Ice road trucker, prisoner of war and amateur physicist Adolf Duesterhus is now memorialized in a local scholarship.
Offered through the Yellowknife Community Foundation, the scholarship grants $2,000 to any student who has spent two years in Yellowknife and plans to enter a post-secondary STEM (science, technology, engineering, and math) program. The deadline is May 15.
Rosella Stoesz, executive director of the foundation, said the organization had little information on Duesterhus beyond a 2012 assembly statement from then-Weledeh MLA Bob Bromley.
“This is a little bit of a different fund than what we’re normally putting out there,” Stoesz said. “It came to us with absolutely no parameters.”
She said the organization knew little of Duesterhus, and may revise the criteria in the future if it learns more.

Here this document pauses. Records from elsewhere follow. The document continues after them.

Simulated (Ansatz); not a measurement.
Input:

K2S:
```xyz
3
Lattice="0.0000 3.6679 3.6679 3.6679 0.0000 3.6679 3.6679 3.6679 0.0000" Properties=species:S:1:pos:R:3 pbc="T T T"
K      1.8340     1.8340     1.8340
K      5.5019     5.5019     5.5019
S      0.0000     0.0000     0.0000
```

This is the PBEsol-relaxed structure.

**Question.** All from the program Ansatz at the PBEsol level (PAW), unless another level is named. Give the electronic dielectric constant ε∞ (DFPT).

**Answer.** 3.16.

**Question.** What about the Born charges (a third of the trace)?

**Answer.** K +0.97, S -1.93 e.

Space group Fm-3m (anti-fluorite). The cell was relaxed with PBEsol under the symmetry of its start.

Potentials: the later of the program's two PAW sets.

According to a 2012 Yellowknifer article, Duesterhus worked as an aircraft armorer before he was captured during the Second World War. A Soviet prisoner, the article reported that American troops set Duesterhus free at the end of the war, leaving him to to walk home from the Eastern front with “a little can of butter and a pocket full of sugar.”
He arrived in Quebec City in 1953, according to the article. His arrival was the culmination of a five-year dream, quoting from his unpublished memoir, Driving Northern Byways: Memories of Northern Ground Transport in the Fifties and Sixties.
Duesterhus taught himself English by reading short stories and referencing a dictionary each time he found an unfamiliar word, according to the article.
When he arrived in Canada, he had eight American dollars and a train ticket to Edmonton, where he saw a job ad for Giant Mine. “I had made it!” Duesterhus wrote in his memoir about finding a job at Giant Mine. “Less than two weeks after arriving in Canada I had a job.”
After his work at the mine, he moved onto Curry Construction, where he ran equipment and supplies on the ice roads.
Bromley was Duesterhus’s neighbour, and he fondly recalled “many of his hair-raising tales of too-heavy equipment on too-thin ice.”
He also noted Duesterhus’s passion for self-taught physics, complex mathematics and theory. Bromley stated that Duesterhus contributed to scholarly journals and was “always at work on explanations of phenomena few of us are aware of, let alone understand.”
Yellowknifer’s article describes Duesterhus as an introverted and deeply private ice road trucker. Bromley called him “eccentric,” but also an ever-ready community participant and helper.
In a news release, Robin Greig, president of the Yellowknife Community Foundation, said Duesterhus played a key role in the early development of the city.
Duesterhus, who has two nephews in Germany, reflected that sentiment in the closing words of his memoir. With his parting statements, he aimed to salute the early residents of the city.
“All of these good people helped make Yellowknife and the surrounding region what it is today,” he wrote. “I salute them all — those who have passed on and those who, like myself, are still lucky enough to be here to enjoy what we worked so hard together to build.”